Performance with individual inserts


#1

I have noticed poor select performance on our MapD table compared to MySQL, particularly when doing individual inserts. I understand individual inserts cause a lot of extra metadata to be generated that has to be read from disk occasionally when doing other selects and that it’s recommended to use bulk inserts instead.

I could not find much in the documentation on this metadata except for this forum post:

Questions:

  1. Over a period of time with many inserts (both bulk or individual) will table performance continue to degrade as more metadata is generated? Is there a way to cleanup/compact this metadata so MapD treats the table as if all data was just bulk inserted again?

  2. If we want data to continue to stream in regularly all day what would be best? Let’s assume 1000 rows per second come in. What would be best:
    a) Individual insert for each and every row.
    b) Batching up 1000 rows and inserting bulk once per second.
    c) Batching up X rows and inserting bulk once per Y (please guide on X and Y here, or the thinking and reasoning behind choosing X and Y).

  3. Why does a second select operation after the first one cause delayed performance on a system where the entire table can fit into GPU memory?

Thanks,
Brian


#2

Hi Brian -

The important thing to note here is that OmniSci and MySQL are fundamentally different style databases, where OmniSci is a columnar database (sometimes referred to as an “analytics” database) and MySQL is a row-oriented database (sometimes referred to as a “transactional” database). So if your use case is one where each row is important (e.g., an order to be shipped) instead of a handful of columns (e.g., calculating transaction volume by customer type, state and day of week), then MySQL could be the more appropriate tool.

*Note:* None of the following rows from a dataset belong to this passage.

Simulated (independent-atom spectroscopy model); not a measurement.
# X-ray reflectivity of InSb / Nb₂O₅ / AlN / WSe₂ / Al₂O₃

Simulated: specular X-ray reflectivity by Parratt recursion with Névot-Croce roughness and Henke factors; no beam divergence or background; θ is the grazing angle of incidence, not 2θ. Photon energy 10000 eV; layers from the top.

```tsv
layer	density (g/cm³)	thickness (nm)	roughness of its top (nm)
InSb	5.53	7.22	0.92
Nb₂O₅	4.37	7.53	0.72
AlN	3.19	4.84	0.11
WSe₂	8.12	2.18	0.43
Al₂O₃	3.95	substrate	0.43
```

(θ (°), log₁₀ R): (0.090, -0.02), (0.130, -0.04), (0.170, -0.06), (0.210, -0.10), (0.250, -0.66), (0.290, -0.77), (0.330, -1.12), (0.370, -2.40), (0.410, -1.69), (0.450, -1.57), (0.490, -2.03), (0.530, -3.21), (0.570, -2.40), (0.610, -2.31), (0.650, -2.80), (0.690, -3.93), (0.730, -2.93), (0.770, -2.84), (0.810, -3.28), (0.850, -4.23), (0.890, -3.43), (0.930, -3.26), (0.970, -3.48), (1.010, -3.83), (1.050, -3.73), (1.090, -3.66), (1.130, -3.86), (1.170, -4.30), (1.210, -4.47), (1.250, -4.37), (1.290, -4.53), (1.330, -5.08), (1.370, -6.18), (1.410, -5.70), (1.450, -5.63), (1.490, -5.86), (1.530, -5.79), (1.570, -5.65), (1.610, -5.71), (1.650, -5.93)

I’m not aware of a specific functionality to do this, other than perhaps once a day taking the records inserted in small batches and re-loading them a day at a time or other time interval that makes sense for your business.

Individual insert will never be a good idea, especially at the volumes you are describing. B) and C) are the same general idea; the more you can batch together, then better off you will be.

How you choose the volume of batching is up to your business needs. If you don’t need to do every second, but instead maybe only need every minute, you’ll immediately have 1/60th of the inserts. The tradeoff is really how frequently you need data, not how large a batch that OmniSci will consume optimally.

Can you provide more detail about this question? It seems unrelated to the others, so I want to make sure I understand what issues you are seeing.

Best,
Randy


#3

Hi @brian_earp,

To give a bit more color to @randyzwitch’s comment , indeed we do keep metadata per insert (whether singleton or batch), so that we can roll back if necessary. However currently we do not vacuum this metadata, so in the case of singleton inserts, a large amount of metadata end up being stored on disk (and required to be read when first touching a table). We are currently looking at what it would take to do cleanup of this metadata, and allow a maximum number of entries either per db page or table.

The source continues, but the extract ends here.